A lot of people didn't know of the Page 2 column he wrote on the Web for
ESPN.com. But Hey, Rube was treasured by
many of us who were not necessarily sports fans. His column, "Death in the afternoon," which was about the meaning of
auto racing champ Dale Earnhardt's violent end, looks in hindsight like a gonzo premonition. It
probably wasn't, yet it reads as though it might have been written about his own death.
Here's part of the lede:
It seemed to send a message, an urgent warning signal that something with a meaning beyond the sum of its parts had gone Wrong & would go Wrong again if something big wasn't cured -- not just in racing, but in the machinery of the American nation.
Thompson's death won't be mourned as widely as Earnhardt's. The same thing could be said of it, however, if not as a warning -- Thompson's whole career was a warning -- at least as confirmation that something in the machinery is way out of whack.
Here -- from another column -- you can see how Thompson turns a piece on the unworthiness of the XFL and its lousy TV ratings to more serious account.
The doomed league's TV ratings slipped another 25 percent for the weekend -- down 71 percent in the four quick weeks since Opening Day -- and that steep a slide is fatal.
If the Dow Jones Index plunged that many points in four weeks, the sidewalks of Wall Street would be littered with the broken bodies of Stockbrokers. Five-hundred people a day would be leaping to their deaths off the Golden Gate bridge.

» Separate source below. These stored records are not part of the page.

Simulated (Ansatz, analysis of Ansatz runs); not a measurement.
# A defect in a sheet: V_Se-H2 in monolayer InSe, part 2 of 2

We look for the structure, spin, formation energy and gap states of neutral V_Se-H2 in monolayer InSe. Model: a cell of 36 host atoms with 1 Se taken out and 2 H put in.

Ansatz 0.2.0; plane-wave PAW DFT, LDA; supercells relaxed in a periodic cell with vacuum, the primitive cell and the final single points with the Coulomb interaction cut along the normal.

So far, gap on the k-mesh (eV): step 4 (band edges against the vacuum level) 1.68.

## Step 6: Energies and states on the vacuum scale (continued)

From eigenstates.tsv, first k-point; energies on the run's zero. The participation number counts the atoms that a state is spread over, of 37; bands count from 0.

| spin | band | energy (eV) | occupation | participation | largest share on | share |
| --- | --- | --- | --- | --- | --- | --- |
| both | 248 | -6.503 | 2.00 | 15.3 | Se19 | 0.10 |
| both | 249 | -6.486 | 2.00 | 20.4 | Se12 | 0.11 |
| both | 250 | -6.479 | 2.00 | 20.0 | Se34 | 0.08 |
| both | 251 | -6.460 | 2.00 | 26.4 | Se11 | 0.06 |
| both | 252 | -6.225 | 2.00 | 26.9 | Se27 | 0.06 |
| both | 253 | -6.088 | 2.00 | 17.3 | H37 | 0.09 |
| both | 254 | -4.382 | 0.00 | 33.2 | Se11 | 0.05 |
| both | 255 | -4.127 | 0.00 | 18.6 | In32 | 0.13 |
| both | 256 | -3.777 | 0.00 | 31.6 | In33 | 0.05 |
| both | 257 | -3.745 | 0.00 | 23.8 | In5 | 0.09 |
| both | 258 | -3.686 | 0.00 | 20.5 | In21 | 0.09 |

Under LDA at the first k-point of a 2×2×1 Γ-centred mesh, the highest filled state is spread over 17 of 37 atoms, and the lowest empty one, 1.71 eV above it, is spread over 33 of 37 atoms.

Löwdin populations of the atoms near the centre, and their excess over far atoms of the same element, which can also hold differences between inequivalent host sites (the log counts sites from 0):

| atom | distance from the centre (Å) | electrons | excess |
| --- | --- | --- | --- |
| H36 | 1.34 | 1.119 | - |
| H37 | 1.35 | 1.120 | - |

The horrible reality of suddenly being stone broke and homeless is more than most people in this country can handle. They will literally seize up and go mad. Your everyday Nervous Breakdown is nothing compared to the hopeless Craziness of a man who woke up in the morning as a Prince and went to bed as a Toad.
That is a guaranteed overweening shock to the Central Nervous System; if you don't go insane from suddenly having to see everything in the world from a point only two inches high, your brain will be churned into cream by having to crawl, head-first, with your eyes open, down a muddy hole in the ground, just to have a place to sleep.
Nobody could handle a situation like That. It is Unacceptable. It is worse than any dream that ever happened in the worst and most tortured hallucinations ever suffered by the most pitiful LSD victim. ... I spent a lot of time with Allen Ginsberg, and I have swapped gruesome tales over whiskey at night with William Burroughs, and neither one of them ever even mentioned a vision so horrible as being instantly changed from a rich and powerful human like Donald Trump into a common leaping toad.
And here, too, you can see in hindsight a gonzo premonition of suicide. It is Thompson writing about himself but also about all of us in a steep, perhaps fatal slide, and a nation's seizure of madness.